We developed a method to simplify complex ocean biogeochemical models so they can run faster in...
This manuscript addresses the important and computationally challenging problem of reducing the complexity of ocean biogeochemical models. The authors adapt a model reduction technique from combustion science (DRGEP) and apply it to the 50-state-variable Biogeochemical Flux Model (BFM), generating a suite of smaller models. The topic is timely and of significant interest to the ocean modeling community.
However, while the goal is laudable, the manuscript in its current form suffers from several fundamental scientific flaws in its methodology, interpretation of results, and the substantiation of its core claims. The proposed "modified DRGEP" method is presented without sufficient theoretical justification and appears ad hoc. Its application requires manual interventions that undermine its claim of being an "automatic" process. Furthermore, the study's conclusions are drawn from a very narrow set of environmental conditions, leading to overstated claims of generalizability. The results include spurious findings, such as a single-variable oxygen model, which stem from a misapplication of the reduction technique. Finally, the central motivation of the paper—improving computational efficiency—is never quantitatively demonstrated.

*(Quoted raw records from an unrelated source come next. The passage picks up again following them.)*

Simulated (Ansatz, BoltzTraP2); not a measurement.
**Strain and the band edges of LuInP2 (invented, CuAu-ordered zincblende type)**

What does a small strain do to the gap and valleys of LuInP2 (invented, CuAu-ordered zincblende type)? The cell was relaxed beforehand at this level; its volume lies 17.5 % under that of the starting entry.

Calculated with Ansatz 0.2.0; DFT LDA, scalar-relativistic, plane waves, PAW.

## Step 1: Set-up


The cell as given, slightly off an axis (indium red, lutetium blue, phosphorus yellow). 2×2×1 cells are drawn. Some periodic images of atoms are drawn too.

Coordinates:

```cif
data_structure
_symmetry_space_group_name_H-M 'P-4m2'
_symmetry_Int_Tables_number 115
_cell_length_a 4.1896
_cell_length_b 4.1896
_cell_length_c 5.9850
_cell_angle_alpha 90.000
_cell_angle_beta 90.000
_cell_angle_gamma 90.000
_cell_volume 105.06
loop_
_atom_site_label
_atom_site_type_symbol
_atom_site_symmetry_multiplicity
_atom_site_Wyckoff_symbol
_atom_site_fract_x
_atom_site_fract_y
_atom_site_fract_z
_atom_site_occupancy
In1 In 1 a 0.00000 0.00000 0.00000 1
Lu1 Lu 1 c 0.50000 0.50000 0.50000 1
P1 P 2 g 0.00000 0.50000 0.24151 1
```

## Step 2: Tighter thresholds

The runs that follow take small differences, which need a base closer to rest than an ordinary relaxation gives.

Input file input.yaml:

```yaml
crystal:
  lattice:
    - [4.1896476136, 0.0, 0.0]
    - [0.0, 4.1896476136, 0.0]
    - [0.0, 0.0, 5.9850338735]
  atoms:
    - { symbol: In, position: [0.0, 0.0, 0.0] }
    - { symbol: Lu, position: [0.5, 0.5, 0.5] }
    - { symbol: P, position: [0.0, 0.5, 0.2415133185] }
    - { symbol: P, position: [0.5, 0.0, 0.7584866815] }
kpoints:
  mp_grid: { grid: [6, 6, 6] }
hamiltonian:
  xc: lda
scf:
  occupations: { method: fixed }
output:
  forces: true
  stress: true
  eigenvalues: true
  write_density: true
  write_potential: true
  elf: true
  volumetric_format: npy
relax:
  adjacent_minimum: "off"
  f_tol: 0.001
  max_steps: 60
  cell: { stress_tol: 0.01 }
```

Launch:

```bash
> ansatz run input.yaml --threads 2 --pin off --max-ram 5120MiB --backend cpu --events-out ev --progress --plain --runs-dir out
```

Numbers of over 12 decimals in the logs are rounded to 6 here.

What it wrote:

Due to these significant issues, the manuscript is not suitable for publication in its current state. A major revision is required to address the methodological weaknesses and to provide a more rigorous validation and analysis of the results.
Specific Comments
The original DRGEP method is rooted in the principles of chemical kinetics. This manuscript replaces the mechanistically-derived interaction coefficient with an empirical "error matrix". This approach is problematic because: (i) The method for calculating the modified direct interaction coefficient—by removing state variables one by one and normalizing by the maximum row-wise error—is not theoretically justified. Why is this specific normalization chosen? It could introduce biases, and its relationship to the propagation of error through a coupled, non-linear system is unclear. (ii) The authors should provide a much more robust defense of this methodological choice, perhaps by testing it on a simpler, known system to demonstrate its validity before applying it to a complex model like the BFM.